French elections: Emmanuel Macron beats Marine Le Pen with 65 per cent of vote

PARIS – Emmanuel Macron was elected president of France on Sunday with a business-friendly vision of European integration, defeating Marine Le Pen, a far-right nationalist who threatened to take France out of the European Union, early projections showed.

Macron, 39, a former economy minister who ran as a “neither left nor right” independent promising to shake up the French political system, took 65.1% to Le Pen’s 34.9%, according to initial projections from early counts, Guardian reported.

“A new chapter in our long history has opened this evening,” Macron said in a statement. “I would like it to be one of hope and of confidence rediscovered.”

Three projections, issued within minutes of polling stations closing at 8 p.m. (2 p.m. ET), showed Macron beating Le Pen by around 65 percent to 35 – a gap wider than the 20 or so percentage points that pre-election surveys had pointed to.

Even so, it was a record performance for the National Front, a party whose anti-immigrant policies until recently made it a pariah in French politics, and underlined the scale of the divisions that he must try to heal.

Le Pen’s high-spending, anti-globalisation ‘France-first’ policies may have unnerved financial markets but they appealed to many poorer members of society against a background of high unemployment, social tensions and security concerns.
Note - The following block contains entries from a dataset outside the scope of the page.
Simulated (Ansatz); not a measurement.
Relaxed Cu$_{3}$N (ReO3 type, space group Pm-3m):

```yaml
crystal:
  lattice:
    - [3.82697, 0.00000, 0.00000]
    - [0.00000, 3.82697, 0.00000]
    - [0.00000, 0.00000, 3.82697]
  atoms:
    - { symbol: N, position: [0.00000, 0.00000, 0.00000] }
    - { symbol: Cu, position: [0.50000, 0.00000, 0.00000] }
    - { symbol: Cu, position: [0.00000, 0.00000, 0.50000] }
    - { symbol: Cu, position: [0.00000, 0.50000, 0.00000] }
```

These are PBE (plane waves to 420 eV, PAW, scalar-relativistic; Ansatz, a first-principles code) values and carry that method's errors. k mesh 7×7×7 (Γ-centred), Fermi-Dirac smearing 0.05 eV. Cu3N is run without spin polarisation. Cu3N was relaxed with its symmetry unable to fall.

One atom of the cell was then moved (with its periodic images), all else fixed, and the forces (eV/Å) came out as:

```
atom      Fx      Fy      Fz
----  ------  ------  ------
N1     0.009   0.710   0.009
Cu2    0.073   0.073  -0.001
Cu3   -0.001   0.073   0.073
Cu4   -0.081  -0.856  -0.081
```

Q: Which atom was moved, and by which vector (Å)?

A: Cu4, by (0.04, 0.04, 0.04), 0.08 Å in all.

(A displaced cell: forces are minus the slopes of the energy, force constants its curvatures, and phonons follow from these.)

According to Guardian, after the Brexit vote and the election of Donald Trump as US president, the race for the Élysée was the latest election to shake up establishment politics by kicking out the figures that stood for the status quo, ejecting the mainstream parties that have dominated French politics for 50 years and leaving the political novice Macron to do battle with the far right.

The 48-year-old’s share of the vote was set to be almost twice that won by her father Jean-Marie, the last National Front candidate to qualify for a presidential runoff, who was trounced by Jacques Chirac in 2002.

Macron’s immediate challenge will be to secure a majority in next month’s parliamentary election for En Marche!